Sunday, March 28, 2010

The "special" one

A group of MPs have questioned Britain's "special relationship" with the USA and some parts of the media have suggested that this means the relationship is over.

In truth, all they have actually done is attempt to restate what the "special relationship" is - and they got it more or less right. Over the last twenty years or so - and the last decade in particular - the general assumption has been that the "special relationship" consists of some sort of unwritten reciprocal arrangement to scratch one another's back.

This is mostly a media driven assumption - because the media today is extremely lazy and largely ignorant - but it is fairly easy to understand given the lengths Tony Blair went to ingratiate himself with the US authorities and public. But Blair wasn't doing that for Britain's benefit - because Blair is no fool.

Blair knew that he wasn't going to be PM for ever and he knows that most ex-Prime Ministers end up comparatively scratching an obscure living once they depart office. That was never going to be enough for the vain Blair and his crone wife. They wanted fame and money and they knew where that money was and where the pursuit of fame is rewarded - so Blair manipulated that "special relationship" for his own ends.

Personally speaking, that is enough to condemn Blair as a person and a politician - that he put his personal goals before those of the country he was supposed to be leading - but most people still don't understand that about Blair. I don't blame them - after all, we've become used to our politicians putting personal ambition before national interest ever since we joined the EU and the lines are now so blurred that few people recognise this when it happens.

Blair manipulated the "special relationship" to serve his own ends in the same way that many politicians on both sides of the House of Commons manipulate our relationship with the EU for their own ends. The difference is that the relationship with the EU is an enforced and uncomfortable one which is causing considerable damage to our national status and culture.

The "special relationship" with the US was not a political one. Instead it was about two distinct and separate nations who happened to have a lot in common - shared values, culture and even history. It was never about what we could do for each other except incidentally - it was about what we had in common with each other.

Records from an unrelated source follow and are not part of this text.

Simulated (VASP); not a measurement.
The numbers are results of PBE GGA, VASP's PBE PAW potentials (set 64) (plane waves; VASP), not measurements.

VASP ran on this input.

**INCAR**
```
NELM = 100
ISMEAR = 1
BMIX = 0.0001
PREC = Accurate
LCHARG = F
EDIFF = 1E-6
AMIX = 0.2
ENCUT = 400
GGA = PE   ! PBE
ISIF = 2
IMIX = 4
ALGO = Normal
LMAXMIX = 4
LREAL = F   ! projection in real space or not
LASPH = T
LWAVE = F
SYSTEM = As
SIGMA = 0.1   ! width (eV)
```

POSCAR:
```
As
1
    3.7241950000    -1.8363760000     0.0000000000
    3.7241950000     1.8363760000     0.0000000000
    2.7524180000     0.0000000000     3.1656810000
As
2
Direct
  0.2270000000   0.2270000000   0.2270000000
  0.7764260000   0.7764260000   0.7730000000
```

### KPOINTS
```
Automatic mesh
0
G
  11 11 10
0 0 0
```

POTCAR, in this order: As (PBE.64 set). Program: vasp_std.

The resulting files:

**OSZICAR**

What ruined that relationship was not anything that happened in the last twenty years - it is what happened in 1973 when Heath took us into an alliance with a bunch of countries with whom we had little in common and nothing to learn from.

Our "special relationship" with the USA is the same now as it was in 1940 - and the same as it is with Australia, New Zealand and Canada. It's never had an official name, but generally it is known as the Anglosphere. The Anglosphere consists of other nations who, mainly due to our imperial past, have a lot in common with British values and culture and it is an accident of history that one of those happened to be the most powerful nation of the 20th century.

That's all the "special relationship" ever was and will be. The only way it can be changed is if something happens to change the values and culture of one of those nations. Well, something is happening that is changing the values and culture of one of those nations, but it is not in America, or in Canada or in Australia - it is happening here and it is called the EU.